In Re Estate of Wartels

338 So. 2d 48 | Fla. Dist. Ct. App. | 1976

338 So. 2d 48 (1976)

In re the ESTATE of Lester WARTELS, Deceased.
Tillie WARTELS, Appellant,
v.
Edmund S. WARTELS, Executor of the Estate of Lester Wartels, Appellee.
Edmund S. WARTELS, Executor of the Estate of Lester Wartels, Appellant,
v.
Tillie WARTELS, Appellee.

Nos. 75-1216 and 75-1956.

District Court of Appeal of Florida, Third District.

September 14, 1976.
Rehearing Denied October 14, 1976.

Sinclair, Louis & Siegel, Miami, for Edmund Wartels.

Abramson, Scremin, Mendigutia & Libman, Miami, for Tillie S. Wartels.

*49 Before BARKDULL, C.J., and HENDRY and NATHAN, JJ.

PER CURIAM.

Petitioner, Tillie Wartels, appeals from an order denying her homestead rights in the cooperative apartment of her deceased husband, Lester Wartels. Executor Edmund Wartels, appeals from a judgment on jury verdict awarding Tillie Wartels dower in the estate of Lester Wartels, notwithstanding an antenuptial agreement renouncing dower and homestead.

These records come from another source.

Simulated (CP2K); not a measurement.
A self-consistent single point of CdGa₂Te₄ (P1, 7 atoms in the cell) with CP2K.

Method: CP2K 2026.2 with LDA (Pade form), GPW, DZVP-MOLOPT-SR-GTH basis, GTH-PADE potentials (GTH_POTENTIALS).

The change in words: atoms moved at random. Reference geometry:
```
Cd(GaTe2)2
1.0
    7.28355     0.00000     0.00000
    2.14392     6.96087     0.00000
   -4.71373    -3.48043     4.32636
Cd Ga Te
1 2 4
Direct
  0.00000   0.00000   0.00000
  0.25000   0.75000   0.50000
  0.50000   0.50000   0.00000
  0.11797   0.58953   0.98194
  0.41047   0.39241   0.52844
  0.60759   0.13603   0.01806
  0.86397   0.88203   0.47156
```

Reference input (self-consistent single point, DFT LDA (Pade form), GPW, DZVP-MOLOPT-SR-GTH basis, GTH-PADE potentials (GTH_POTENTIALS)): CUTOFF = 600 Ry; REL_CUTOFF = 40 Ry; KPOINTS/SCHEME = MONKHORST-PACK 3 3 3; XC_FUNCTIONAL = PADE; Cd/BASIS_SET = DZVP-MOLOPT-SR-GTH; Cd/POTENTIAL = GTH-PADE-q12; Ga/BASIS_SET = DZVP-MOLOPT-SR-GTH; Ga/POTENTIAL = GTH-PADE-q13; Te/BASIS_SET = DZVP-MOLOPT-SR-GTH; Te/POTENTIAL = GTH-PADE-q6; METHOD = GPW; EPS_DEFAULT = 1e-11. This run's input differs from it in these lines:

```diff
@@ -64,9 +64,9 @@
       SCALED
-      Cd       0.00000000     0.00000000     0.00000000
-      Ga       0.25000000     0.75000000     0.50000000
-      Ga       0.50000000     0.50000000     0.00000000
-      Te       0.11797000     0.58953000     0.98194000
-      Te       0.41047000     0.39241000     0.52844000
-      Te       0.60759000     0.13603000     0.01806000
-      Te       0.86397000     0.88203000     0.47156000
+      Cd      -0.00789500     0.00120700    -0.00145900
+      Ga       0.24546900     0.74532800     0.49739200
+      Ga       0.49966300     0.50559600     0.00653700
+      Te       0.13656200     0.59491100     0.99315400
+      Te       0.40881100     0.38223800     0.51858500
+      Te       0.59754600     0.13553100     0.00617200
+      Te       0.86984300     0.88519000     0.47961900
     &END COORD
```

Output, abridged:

The primary question raised with reference to the dower rights of the widow is whether the court erred in granting the widow a jury trial under Section 733.12(3)(a), Florida Statutes,[1] without previously having made a non-jury determination of the validity of the antenuptial agreement, and if invalid, then rescinding and cancelling it; where, moreover, the allegations in the pleadings were not framed to try the validity of the antenuptial agreement, but the jury had to reach that question in order to award dower to the widow. We answer in the negative for two reasons. The first is based on the line of Florida cases which espouse the principle that the submission of questions of fact to a jury in cases involving equitable relief, which questions are traditionally within the province of the trial judge, is a matter within the discretion of the trial judge. Berg v. New York Life Insurance Company, 88 So. 2d 915 (Fla. 1956); St. Sophia Greek Orthodox Community v. Vamvaks, 213 So. 2d 313 (Fla. App.3d 1968); Sanitary Linen Service Company v. Executive Uniform Rental, Inc., 270 So. 2d 432 (Fla.App.3d 1972). No abuse of that discretion has been shown by the appellant herein.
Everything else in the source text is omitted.